Shit gmail? Now I have to open another email account. Yay. :rolleyes:
[QUOTE=Janus Vesta;23671126]Shit gmail? Now I have to open another email account. Yay. :rolleyes:[/QUOTE]
Remember, we're willing to accommodate. Email us and well work something out.
i submitted my zombie story.
I don't have a Gmail account so i just sent in my story.
[QUOTE=-Dazed-;23671044]Yea, we had a hard time deciding on what to do.[/quote]
It went something like this, to give you a good idea:
"All right, so what genre/theme?"
"Comedy fiction."
"But I like fantasy more."
"Well how about-"
"POST APOCALYPTICA!"
"What?"
"But what about people who post post-apocalyptica humor, rather than drama?"
<insert long heated discussion about judging humor to drama, and how it's impossible.>
<insert conclusion that the theme is post-apocalyptica drama>
Five minutes later...
"YOU'RE A FUCKING WIZARD HARRY."
Don't ask we how got to that, but that's basically how it happened.
[QUOTE=Garb;23671090]Once upon a time, joe the retarded eel was walking along, Humming his favorite song- when suddenly he heard a earth rattling crack. It was a Nuke.

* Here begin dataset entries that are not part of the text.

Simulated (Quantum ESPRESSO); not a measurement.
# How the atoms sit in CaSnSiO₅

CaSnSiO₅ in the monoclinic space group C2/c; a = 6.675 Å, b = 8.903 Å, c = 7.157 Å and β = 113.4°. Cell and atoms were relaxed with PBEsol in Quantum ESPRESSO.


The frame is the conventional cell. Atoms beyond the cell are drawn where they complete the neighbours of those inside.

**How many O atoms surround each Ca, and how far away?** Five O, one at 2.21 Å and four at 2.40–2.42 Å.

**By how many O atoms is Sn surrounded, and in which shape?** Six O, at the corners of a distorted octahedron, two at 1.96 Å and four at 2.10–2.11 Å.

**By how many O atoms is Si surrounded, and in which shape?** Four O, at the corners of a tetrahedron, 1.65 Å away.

All of a sudden joe had a heart attack and died.[/quote]
But Joe was the nuke.
Also, good luck to everyone who enters. I sort of regret signing up as a judge because I'd feel like I'd do good with this theme, but I decided being incredibly harsh on other people's work will make me feel better about my own writing flaws.
[QUOTE=-Dazed-;23671142]Remember, we're willing to accommodate. Email us and well work something out.[/QUOTE]
No, it's fine. I don't really mind making another one.
[editline]lol[/editline]
Wow, I had a gmail account I forgot about. Awesome.
Can those who [i]do[/i] submit a story post it in this thread as well?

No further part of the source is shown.